Clarify difference between output and h_n in RNN?

Hey,

I am trying to design an RNN-based model that processes time series data. In principle, I don’t understand the exact usages of output and h_n.

In my understanding, output is for instance a matrix (batch_size,L,Hout), where L = 0,…,t (sort of) and Hout is the number of output features (i.e. number of entries in the hidden state vector. Therefore, output is like a matrix containing [h_0|h_1|…|h_L]. Thus, if we wanted to have just the last / most recent hidden state, we would simply slice the last column h_L of that matrix?
And then there is h_n, which, as I understand, is exactly this last column of the matrix? Is this returned for convenience? Or do I misunderstand the whole thing?

Furthermore, if we wanted to learn the output of the rnn cell with a different dimension than the hidden state has, we would put for instance a fully connected layer with dimension (Hout,O) “on top” of the last state of the rnn, where O is the intended size of the output? Then, if we wanted to return an entire sequence, we would apply the learned hidden-to-output function with weight matrix dimension (Hout,O) to as many past hidden states as the desired prediction sequence length?

Hope these formulations are clear, I am still just finding my way around the theory.

Best, JZ

Hello, @jayz!

I’m not a specialist in RNNs too and also got confused when learning them.
But I think I can help you in this case :slight_smile:

Answering you questions:

Q1: if we wanted to have just the last / most recent hidden state, we would simply slice the last column h_L of that matrix?
Q2: there is h_n, which, as I understand, is exactly this last column of the matrix?
A: For both questions, the answer is yes. For RNNs and GRUs it’s right.

Q3: do I misunderstand the whole thing?
A: No, you undestood it correctly, but it’s correct for the classic RNN and for GRU. For them, the output is also used as the hidden state.
What maybe you didn’t learn yet or are not considering is that there is another type of RNN called LSTM (Long-Short Term Memory). This architecture actually computes two values, one for the output and other for hidden state.
If I’m not wrong, the classic RNN was first developed, then LSTM and finally GRU is a simplification of the LSTM.

Q4: Is this returned for convenience?
A: Yes, returned for convenience, considering different types of RNNs (classic, LSTM or GRU).
Now that you know that LSTM computes two different values for output and hidden state, Pytorch simply returns h_n in all RNNs implementations so that you can freely exchange the type of RNN without needing to change your whole code.

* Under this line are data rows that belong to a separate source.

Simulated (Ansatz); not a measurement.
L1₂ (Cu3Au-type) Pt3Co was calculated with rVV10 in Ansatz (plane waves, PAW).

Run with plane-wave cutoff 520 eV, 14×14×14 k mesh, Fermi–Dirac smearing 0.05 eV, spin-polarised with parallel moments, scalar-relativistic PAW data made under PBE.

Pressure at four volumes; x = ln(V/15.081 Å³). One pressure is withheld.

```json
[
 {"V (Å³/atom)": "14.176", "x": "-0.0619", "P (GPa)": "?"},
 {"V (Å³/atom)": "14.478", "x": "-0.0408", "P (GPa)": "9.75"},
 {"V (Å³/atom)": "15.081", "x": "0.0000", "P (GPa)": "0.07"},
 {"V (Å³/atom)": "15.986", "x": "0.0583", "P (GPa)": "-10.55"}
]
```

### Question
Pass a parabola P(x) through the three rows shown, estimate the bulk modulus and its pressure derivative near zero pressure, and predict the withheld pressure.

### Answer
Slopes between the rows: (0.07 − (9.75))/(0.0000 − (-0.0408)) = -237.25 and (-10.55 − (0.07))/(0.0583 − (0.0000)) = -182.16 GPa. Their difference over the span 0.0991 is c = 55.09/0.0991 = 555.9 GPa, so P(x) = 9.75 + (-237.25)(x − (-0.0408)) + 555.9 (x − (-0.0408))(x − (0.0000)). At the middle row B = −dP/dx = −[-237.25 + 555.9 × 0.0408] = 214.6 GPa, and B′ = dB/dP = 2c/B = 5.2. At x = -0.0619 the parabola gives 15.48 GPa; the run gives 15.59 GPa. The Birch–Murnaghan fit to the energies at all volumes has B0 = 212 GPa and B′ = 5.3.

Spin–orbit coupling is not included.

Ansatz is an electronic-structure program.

Q5: Furthermore, if we wanted to learn the output of the rnn cell with a different dimension than the hidden state has, we would put for instance a fully connected layer with dimension (Hout,O) “on top” of the last state of the rnn, where O is the intended size of the output? Then, if we wanted to return an entire sequence, we would apply the learned hidden-to-output function with weight matrix dimension (Hout,O) to as many past hidden states as the desired prediction sequence length?
A: In the classic RNN, it’s not possible to use different dimensions for output e hidden state, exactly because they are the same. To set different dimensions for output and hidden state, you have to use another architecture, just like LSTM.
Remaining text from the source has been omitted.